An FPR Symposium: Shop Class as Soul Craft, by Matthew Crawford
During the course of this entire week, FPR will devote its main pages to a symposium on the recent book Shop Class as Soul Craft by Matthew Crawford. The book has been widely discussed in the pages and on the airwaves of a number of major media outlets, and clearly has struck a chord with contemporary readers concerned about the trajectory of the modern American workplace away from knowing how to do things instead toward a dominant role of the kind of work done by what Robert Reich called “symbolic analysts.” Coming at a time of economic crisis, an increased interest (and necessity) of repairing our own stuff and growing our own food, and growing concern about the viability of an economic system based upon outsourcing and offshoring, the book is a timely reminder that certain kinds of work are always necessary, and further, that many of the manual trades possess an inherently integrative and purposive function that are often lacking in the sorts of deracinated jobs in many contemporary blue- and white-collar workplaces. It is a repudiation of much of the ideology that underlies modern globalization and elite and academic assumptions about the superiority of office work over hand craft.
In the book, Matt Crawford argues on behalf of the virtues of crafts – those forms of work that require skill of hands, a storehouse of knowledge and experience, patience, improvisational ability, and creativity. His book is a seering indictment of the alienation and deforming nature of much of what constitutes modern work, whether those “manual” jobs that tend to be modeled on mass-production models of assembly line, or “brain” work that more often than not results in workplaces that resemble “The Office” or “Dilbert.” He argues fiercely against the notion that there ought to be a conceptual separation between “manual” and “mental” work, noting that the crafts require a high degree of thought and creativity. The book argues for a reconsideration of many modern assumptions about the superiority of certain kinds of educational tracks and life paths, and ably points out that many modern office jobs are just as intellectually deadening as the assembly line jobs that once required 93 job offers for every one position being filled. There was a time when men and women had a sense of the dignity of work that most people refused to remain in a job that degraded and alienated its holder. Now, Crawford suggests, many regard such work (especially its white collar iterations) as a badge of success.

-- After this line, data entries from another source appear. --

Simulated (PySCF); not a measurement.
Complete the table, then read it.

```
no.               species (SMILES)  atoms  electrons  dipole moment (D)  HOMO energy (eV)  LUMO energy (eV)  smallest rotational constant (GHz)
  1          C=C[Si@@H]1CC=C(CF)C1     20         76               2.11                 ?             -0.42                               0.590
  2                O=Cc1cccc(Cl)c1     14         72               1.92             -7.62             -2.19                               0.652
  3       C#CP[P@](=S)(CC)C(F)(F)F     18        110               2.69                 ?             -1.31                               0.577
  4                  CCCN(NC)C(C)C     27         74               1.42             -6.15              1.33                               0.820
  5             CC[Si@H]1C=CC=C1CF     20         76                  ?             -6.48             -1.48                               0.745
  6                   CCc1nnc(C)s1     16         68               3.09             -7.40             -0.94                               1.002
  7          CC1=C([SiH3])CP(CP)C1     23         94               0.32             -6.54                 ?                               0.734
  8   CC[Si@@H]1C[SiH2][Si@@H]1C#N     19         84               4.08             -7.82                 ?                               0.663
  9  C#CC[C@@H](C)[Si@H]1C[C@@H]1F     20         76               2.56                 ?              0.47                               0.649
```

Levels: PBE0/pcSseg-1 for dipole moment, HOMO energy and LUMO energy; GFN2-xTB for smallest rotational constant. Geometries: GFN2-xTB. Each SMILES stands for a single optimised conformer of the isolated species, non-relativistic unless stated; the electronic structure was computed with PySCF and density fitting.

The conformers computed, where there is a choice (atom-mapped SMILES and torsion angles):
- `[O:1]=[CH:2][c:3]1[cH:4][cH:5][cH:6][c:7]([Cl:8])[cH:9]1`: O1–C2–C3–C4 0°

Matt brings a great deal of personal authority and experience to the basic argument of his book: he grew up working as an electrician and currently owns a motorcycle repair shop in Richmond, VA, but also holds a Ph.D. in political philosophy from the University of Chicago and a fellowship in the Institute for Advanced Studies in Culture at the University of Virginia. In this book he brings together the two worlds that are often sundered by a modern form of Gnosticism, the privileging of the work of mind over the work of hands. The book is highly readable – an appealing combination of serious philosophical reflection and often uproarious personal anecdotes. For those readers who have not yet read the book, but are interested in learning more of its basic argument in the course of reading the various assessments of the book on offer here this week, we recommend (in addition to reading the book itself) this early version of the book’s argument - an essay that first appeared in the fine journal The New Atlantis – and this excerpt from the book that appeared in the pages of the New York Times Magazine.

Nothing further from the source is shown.